Search code examples
c++gccaddress-sanitizer

C++ programs fail with ASAN (AddressSanitizer:DEADLYSIGNAL)


I have been using ASAN in C++ for a long time, and now I just link with ASAN and get DEADLYSIGNAL executing the resulting program. For example:

p.cpp:

int main() { return 0; }

I compile it:

$ c++ -o p p.cpp -fsanitize=address -fsanitize=undefined

I execute it:

$ ./p
AddressSanitizer:DEADLYSIGNAL
AddressSanitizer:DEADLYSIGNAL
AddressSanitizer:DEADLYSIGNAL
AddressSanitizer:DEADLYSIGNAL
AddressSanitizer:DEADLYSIGNAL
AddressSanitizer:DEADLYSIGNAL
Segmentation fault (core dumped)

This began to happen in some machines. In the machines where compiling with ASAN works, also works an executable compiled with ASAN in a machine where ASAN fails, so it does not seem to be a problem within the executable itself.

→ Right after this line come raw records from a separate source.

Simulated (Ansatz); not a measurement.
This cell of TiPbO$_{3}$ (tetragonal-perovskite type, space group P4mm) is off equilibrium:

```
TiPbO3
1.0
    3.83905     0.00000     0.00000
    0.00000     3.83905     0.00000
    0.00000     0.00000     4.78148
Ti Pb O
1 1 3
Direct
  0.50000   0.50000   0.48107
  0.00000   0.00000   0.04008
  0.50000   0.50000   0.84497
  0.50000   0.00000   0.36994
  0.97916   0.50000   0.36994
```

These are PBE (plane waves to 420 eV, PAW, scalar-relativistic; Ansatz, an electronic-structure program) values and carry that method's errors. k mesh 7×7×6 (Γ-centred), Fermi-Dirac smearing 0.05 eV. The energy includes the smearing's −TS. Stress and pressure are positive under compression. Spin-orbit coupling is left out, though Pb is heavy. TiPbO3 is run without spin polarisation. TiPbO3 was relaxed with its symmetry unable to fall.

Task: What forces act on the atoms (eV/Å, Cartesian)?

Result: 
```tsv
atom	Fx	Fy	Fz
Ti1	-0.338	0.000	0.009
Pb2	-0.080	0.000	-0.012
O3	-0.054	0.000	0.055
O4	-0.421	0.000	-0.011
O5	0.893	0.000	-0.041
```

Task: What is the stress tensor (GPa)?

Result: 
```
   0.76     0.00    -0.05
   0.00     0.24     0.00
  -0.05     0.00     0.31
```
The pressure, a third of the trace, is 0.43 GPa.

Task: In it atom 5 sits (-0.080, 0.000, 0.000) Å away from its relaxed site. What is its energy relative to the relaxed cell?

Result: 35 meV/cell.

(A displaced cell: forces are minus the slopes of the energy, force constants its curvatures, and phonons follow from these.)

If I use a single sanitization, either sanitize=undefined or sanitize=address, it also works, but the combination of both fails. Of course, with no sanitization at all, works fine as well.

My setup is:

$ c++ --version
c++ (Ubuntu 11.4.0-1ubuntu1~22.04) 11.4.0
Copyright (C) 2021 Free Software Foundation, Inc.
This is free software; see the source for copying conditions.  There is NO
warranty; not even for MERCHANTABILITY or FITNESS FOR A PARTICULAR PURPOSE.

Under Ubuntu 22.04.4.

gdb does not allow debugging on programs compiled with ASAN, but here's its output for what is worth:

$ gdb p
GNU gdb (Ubuntu 12.1-0ubuntu1~22.04) 12.1
Copyright (C) 2022 Free Software Foundation, Inc.
License GPLv3+: GNU GPL version 3 or later <http://gnu.org/licenses/gpl.html>
This is free software: you are free to change and redistribute it.
There is NO WARRANTY, to the extent permitted by law.
Type "show copying" and "show warranty" for details.
This GDB was configured as "x86_64-linux-gnu".
Type "show configuration" for configuration details.
For bug reporting instructions, please see:
<https://www.gnu.org/software/gdb/bugs/>.
Find the GDB manual and other documentation resources online at:
    <http://www.gnu.org/software/gdb/documentation/>.

For help, type "help".
Type "apropos word" to search for commands related to "word"...
Reading symbols from p...
(gdb) run
Starting program: /tmp/p 
[Thread debugging using libthread_db enabled]
Using host libthread_db library "/lib/x86_64-linux-gnu/libthread_db.so.1".
==432014==LeakSanitizer has encountered a fatal error.
==432014==HINT: For debugging, try setting environment variable LSAN_OPTIONS=verbosity=1:log_threads=1
==432014==HINT: LeakSanitizer does not work under ptrace (strace, gdb, etc)
[Inferior 1 (process 432014) exited with code 01]
(gdb) bt
No stack.
(gdb) 

Later notes:

  • this bug is perfectly reproducible by installing a fresh Ubuntu 22.04 and installing g++.
  • in some machines it takes a few tries before reproducing it.
  • at this point, I have not a single Ubuntu 22.04 machine where this bug does not reproduce.

Solution

  • EDIT: This is the same issue as: Possible Bug in GCC Sanitizers? See that thread for a more detailed explanation about the root cause.

    Original Response

    I just did some tests, and found that this is somehow related to ASLR (address space layout randomization). If you disable it (echo 0 | sudo tee /proc/sys/kernel/randomize_va_space) it will not crash. (At least it didn't crash for >20k tries.) This is also the reason why it doesn't crash every time, because it apparently depends on where in the address space the libraries get loaded.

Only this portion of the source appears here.